Tech 10: Big Developments In Big Data

Information Please

The big data space remains one of the most fast-moving in the IT industry with rapid product updates and improvements from established companies and a continuous wave of innovative products from startups.

Many of the most recent big data developments are around the Hadoop platform, including better ways to access and use data stored in Hadoop, and the Apache Spark engine that's revolutionizing big data processing. Cloud-based business analytics is hot, as are new technologies for integrating data from disparate sources.

Here's 10 new products and product upgrades that solution providers should be aware of.

1. Hortonworks DataFlow

Hortonworks DataFlow provides a way to collect and curate "data in motion," information streams from Internet of Things devices such as sensors, geo-location devices, machines and even social networks, and load it into Hadoop or other data management systems for real-time analysis. DataFlow is based on technology originally developed by the National Security Agency and is now an Apache Software Foundation project: Hortonworks recently acquired Onyara, which sold a commercial version of the technology.

2. Alteryx Analytics 10.0

Alteryx Analytics data integration and advanced analytics software gives line-of-business analysts tools to access, blend and analyze data without help from data scientists or the IT department. The new release supports a wider range of database systems with its ability to shift data blending and processing into the database, rather than computer memory, for faster processing.

3. Birst Networked BI

Developed on Birst's multitenant cloud architecture, the Birst Networked BI technology creates a network of business intelligence instances that share a common analytical fabric that can be used across departments and multiple geographic regions -- essentially a virtualized BI system that users can apply to their local data. Birst's approach provides a level of self-service capabilities to users while complying with corporate data governance policies. It also eliminates data silos and reporting chaos that local business intelligence initiatives create.

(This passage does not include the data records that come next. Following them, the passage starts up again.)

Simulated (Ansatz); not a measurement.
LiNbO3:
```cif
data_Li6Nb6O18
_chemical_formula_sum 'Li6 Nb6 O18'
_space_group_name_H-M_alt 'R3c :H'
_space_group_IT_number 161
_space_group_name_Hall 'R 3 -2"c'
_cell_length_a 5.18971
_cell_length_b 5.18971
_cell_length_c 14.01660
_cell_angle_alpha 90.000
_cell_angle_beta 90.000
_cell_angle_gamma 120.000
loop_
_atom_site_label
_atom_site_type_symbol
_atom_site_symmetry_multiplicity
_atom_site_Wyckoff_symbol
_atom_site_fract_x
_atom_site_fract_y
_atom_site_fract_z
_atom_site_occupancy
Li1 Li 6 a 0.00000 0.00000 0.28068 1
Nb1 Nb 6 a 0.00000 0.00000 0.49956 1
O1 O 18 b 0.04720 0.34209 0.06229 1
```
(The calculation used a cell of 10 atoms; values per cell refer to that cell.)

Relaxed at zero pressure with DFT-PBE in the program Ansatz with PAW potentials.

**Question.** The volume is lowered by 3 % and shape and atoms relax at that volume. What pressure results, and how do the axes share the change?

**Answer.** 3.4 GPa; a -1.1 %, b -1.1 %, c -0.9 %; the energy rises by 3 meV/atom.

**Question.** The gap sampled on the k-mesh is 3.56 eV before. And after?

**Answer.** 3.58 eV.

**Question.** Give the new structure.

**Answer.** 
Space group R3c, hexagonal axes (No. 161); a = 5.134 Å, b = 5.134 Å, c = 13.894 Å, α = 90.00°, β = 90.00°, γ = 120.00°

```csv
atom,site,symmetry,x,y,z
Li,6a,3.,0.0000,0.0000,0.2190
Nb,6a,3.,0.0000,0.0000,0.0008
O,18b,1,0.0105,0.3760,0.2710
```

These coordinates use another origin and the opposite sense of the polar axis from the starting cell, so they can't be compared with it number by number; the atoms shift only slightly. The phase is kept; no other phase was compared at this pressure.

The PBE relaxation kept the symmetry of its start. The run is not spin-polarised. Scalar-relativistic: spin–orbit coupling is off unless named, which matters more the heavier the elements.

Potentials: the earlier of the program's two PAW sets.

4. Platfora Big Data Discovery 5.0

Platfora's Big Data Discovery is a Hadoop- and Spark-native analytics platform that helps business users and data scientists visually interact with petabyte-scale data for customer, security and Internet of Things analytics. The company's new Big Data Discovery 5.0 release includes advanced self-service data preparation capabilities that reduce the amount of time it takes business teams to ready data sets for analysis. It supports SQL language data transformations and Microsoft Excel for users who need results in Excel format.

5. Arcadia Data Enterprise

Arcadia Data Enterprise is a unified data discovery, visual analytics and business intelligence platform that runs natively in Hadoop. The software can handle thousands of simultaneous queries and lets business analysts and information workers analyze billions of data records within Hadoop. Arcadia eliminates the need for intermediate data stack technologies and appliances such as data warehouses, OLAP servers and data marts. The company began offering a free, downloadable version of the visual analytics portion of the product in June.

6. Talend 6

Talend 6 introduces native support for Apache Spark and Spark Streaming in the new Talend Real-Time Big Data software. That boosts the speed of the platform's integration capabilities for realtime analytical applications: Talend said converting MapReduce jobs to Spark provides a 5X performance increase. Release 6 also has a built-in Lambda Architecture that creates a single environment for working with bulk and batch, real-time, streaming and Internet of Things data.

7. Tableau 9.1

The new release of the Tableau business analytics software offers a completely redesigned mobile application that makes it easier for users to find, interact with and manage business intelligence content from mobile devices. Also new is a Web data connector that developers use to connect Tableau to a greater number of data sources including Facebook, Twitter and Google Sheets. And Tableau 9.1 provides native connectors to Google Cloud SQL, Amazon Aurora and Microsoft Azure SQL Data Warehouse.

8. Looker Blocks

Looker's Web-based business intelligence platform provides access to data that resides either in a database or in the cloud. The new Looker Blocks are reusable, customizable components of business logic, such as churn prediction or lifetime value metrics, that can be assembled to create complete business analysis queries and speed up the business analytics process. The blocks can be used to analyze a business' sales funnel, for example, monitor customer relationship health, optimize an online storefront or conduct sophisticated Web analytics.

9. Trifacta v3

Trifacta develops software for "data wrangling," the company's term for transforming raw, complex data into clean data with structured formats for analysis. Trifacta v3 offers enhanced capabilities to meet enterprise data governance requirements in security, metadata and data lineage. The release improves on the product's user interface, including new "transformation suggestion cards" that provide visual representations of data transformation suggestions. Trifacta v3 also expands connectivity to additional data sources as Amazon Web Services S3, XLS files and Hive.

10. Altiscale Data Cloud 4.0

Altiscale provides a Big Data-as-a-Service for data scientists and application developers based on the Hadoop platform. Altiscale Data Cloud 4.0 features major upgrades to core Hadoop components such as HDFS and YARN. Also new is a comprehensive Spark-as-a-Service capability that supports all major versions of the Apache Spark cluster computing framework for processing large volumes of data.